Wednesday, August 29, 2007

Economies of Scale in Autos and Computers

Tuesday's Wall Street Journal's Marketplace Section featured two seemingly unrelated articles- Acer's purchase of Gateway, and Chinese auto manufacturers making inroads in Africa.

On closer examination, however, I believe the two share an important link and lesson. They both embody some elements of Schumpeterian dynamics.

In the case of Acer, this Asian computer maker has wisely taken the opportunity to buy market share and brands by scooping up the number three US computer manufacturer, Gateway. By combining supply chains and brands, Acer hopes to, and probably will, gain some margin room while obtaining new branding and price-point flexibility. Clearly, Acer understands that the computer manufacturing game is now largely a commodity one, with a few exceptions, such as HP's recent Pavillion line.

However, for large parts of the market, Acer's ability to provide competitive functionality at lower prices may help it drive Toshiba, Lenovo, and others into less tenable market and profitability positions.

The focus of the other Journal article is the emerging market for new cars in West and Southern Africa. Whereas these areas historically were dumping grounds for used European models, the Chinese have arrived with new cars so affordably priced as to compete favorably with the used car stocks.

What's amazing is that all of the new entrants are Chinese, and no American, or even European names, are to be found. Nary a Ford, Chrysler or GM nameplate.

The article suggested that these auto makers can't really afford to aim so low in price as to compete with the Chinese in Africa. However, at least one Chinese manufacturer warned/promised that they would be moving upmarket, and into richer countries, on the back of the African experience and volumes.

I can't help but think that, a decade hence, we'll read various tomes from the likes of BCG, Bain or McKinsey consultants dissecting the final mistakes of the American auto makers. Can it really be so benign to allow the Chinese to gain a vehicle production foothold, uncontested, in an entire continent? Granted, it's Africa, but, still....

You can just see the Chinese lowering costs along expanding volume curves, gaining manufacturing experience and improving quality, as well as the ability to target small, profitable niches in Africa. Then turning these newly-acquired skills on the low end of the American market.

If you needed fresh reasons to explain the slow, inexorable death of US auto production, here's another one. Complete denial on the part of Detroit that a clutch of rising Chinese vehicle manufacturers can use Africa as a springboard to enter the US with small, efficient, low-priced cars and steal another potential market before American producers can respond.

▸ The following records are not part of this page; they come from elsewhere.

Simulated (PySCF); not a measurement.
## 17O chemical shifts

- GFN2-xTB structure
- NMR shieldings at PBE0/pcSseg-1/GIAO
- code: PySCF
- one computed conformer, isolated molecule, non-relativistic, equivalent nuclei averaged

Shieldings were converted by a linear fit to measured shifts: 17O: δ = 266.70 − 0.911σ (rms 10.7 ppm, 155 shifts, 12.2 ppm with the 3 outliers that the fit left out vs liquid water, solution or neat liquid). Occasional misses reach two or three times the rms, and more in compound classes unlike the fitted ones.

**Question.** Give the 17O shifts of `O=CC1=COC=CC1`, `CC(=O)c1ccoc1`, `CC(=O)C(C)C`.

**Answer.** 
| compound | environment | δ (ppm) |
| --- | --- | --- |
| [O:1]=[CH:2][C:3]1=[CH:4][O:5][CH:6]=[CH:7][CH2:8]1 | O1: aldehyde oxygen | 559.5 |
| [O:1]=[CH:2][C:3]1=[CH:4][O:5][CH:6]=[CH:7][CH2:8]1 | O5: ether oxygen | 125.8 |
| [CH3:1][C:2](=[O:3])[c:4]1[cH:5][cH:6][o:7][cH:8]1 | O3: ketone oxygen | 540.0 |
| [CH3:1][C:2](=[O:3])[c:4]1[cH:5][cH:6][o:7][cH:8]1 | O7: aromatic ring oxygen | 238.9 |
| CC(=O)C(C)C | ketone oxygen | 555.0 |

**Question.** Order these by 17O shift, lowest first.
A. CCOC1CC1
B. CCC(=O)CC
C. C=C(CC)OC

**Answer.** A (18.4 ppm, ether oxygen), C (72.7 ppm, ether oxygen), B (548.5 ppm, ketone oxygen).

It's been the way most prior Asian auto producers have entered. Plus, with fuel economy and environmentalism running rampant these days, it would be reasonable to expect the Chinese nameplates to be more than competitive on fuel consumption, weight, size, etc. They've got a large market with which to experiment, getting smaller, less expensive cars 'right' before shipping them to the US.

Alan (Mulally), Rick (Wagoner), Bob (Nardelli)? Anyone looking east to see the source of your next competitor?

Ironically, the three blind mice probably won't take note of Acer's recent move, and consider how scale and creativity, together, can both protect against further share erosion, as well as be the basis for new growth and profitability.